To help household pets cool off during the summer months, brush cats regularly to remove excess hair, which can insulate the body. Also, shave dogs' hair to one inch in length, but no shorter, because their skin could burn. Sunscreen exposed skin on pets, but make sure any sunscreen or bug repellant used is animal safe.

Never keep pets on asphalt for long, even if the animal is walking or moving around, because their bodies are so close to the ground that their body temperature raises quickly and sensitive paw pads can burn. Likewise, never leave a pet in a parked car because, not only is it illegal in 14 states, but even with the windows open a car can turn into a virtual oven in a very short period of time.

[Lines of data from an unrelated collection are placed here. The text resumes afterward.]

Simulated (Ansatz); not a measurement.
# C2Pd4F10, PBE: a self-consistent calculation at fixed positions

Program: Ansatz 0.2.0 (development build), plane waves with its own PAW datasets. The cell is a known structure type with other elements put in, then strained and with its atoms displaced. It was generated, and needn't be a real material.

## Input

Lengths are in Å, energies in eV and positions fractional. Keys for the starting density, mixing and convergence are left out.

Throughout this summer's activities, never leave a pet unattended around water, because not all pets know how to swim. Instead, introduce the animal to water progressively. Always put flotation devices on pets when they are in a boat and remember to rinse chlorine and other harmful chemicals out of their fur after swimming.

Dr. Steven Hansen, ASPCA's Senior Vice President of Animal Health Services, stated, "Keep alcoholic beverages served at barbecues out of pets' reach, because they can lead to intoxication, depression and coma."

In addition to not giving pets alcoholic beverages, do not feed them foods like grapes, onions, chocolate and anything with the sweetener "xylitol."